Why visual literacy is important

Bailey Freestone

Visual literacy is the ability to look at the world around you and analyze what is being seen to give it a deeper meaning. While students look at their surroundings, they rarely take it in and understand the true meaning behind what they are seeing.

“Most people spend about six seconds looking at a piece of art before they move on,” said Nancy Girard, the University Museums’ educator of visual literacy and learning. “A statistic says that a goldfish has an attention span of seven seconds. I thought that was interesting that a goldfish sometimes gives something more attention than we do.”

Visual literacy doesn’t seem like it’s something that can be taught, and is sometimes easier said than done. Iowa State University Museum’s staff tries to integrate visual literacy into the university’s curriculum. Girard is the head of this program and occasionally gives tours, leads events and is a guest lecturer on campus to help educate the Ames community on becoming visually literate.

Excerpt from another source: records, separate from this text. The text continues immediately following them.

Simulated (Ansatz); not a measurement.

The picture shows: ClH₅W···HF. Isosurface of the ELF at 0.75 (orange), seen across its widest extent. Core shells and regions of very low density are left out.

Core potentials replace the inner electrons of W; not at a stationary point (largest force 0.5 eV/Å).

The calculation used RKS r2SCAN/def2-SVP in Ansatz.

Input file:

Not only does being visually literate help make sense of the world around us, but it also helps teach critical thinking. Girard said, according to a statistic, 90 percent of college faculty think critical thinking is the most important skill for a student to learn, but less than 50 percent of those faculty members will teach critical thinking skills in their classes. Girard hopes to help teach these skills by sharing her combined knowledge of art and visual literacy.

“It’s not just about art, it’s really about communication, it’s about having conversations, it’s about discovery and that critical thinking component,” said Girard. “But we just help teach it through art.”

The University Museum’s visual learning and literacy program is designed to teach people that if they have the right skills and enough patience, they are capable of seeing the world from a different perspective. The museum’s staff believes that if enough time is spent looking at a piece of artwork, one can really learn and appreciate the art in ways not thought of before.

Becoming visually literate requires much practice. Girard recommends that everyone take a second to put down their cell phones while walking on campus to look around, and possibly notice all the little things not normally noticed while walking blindly from building to building.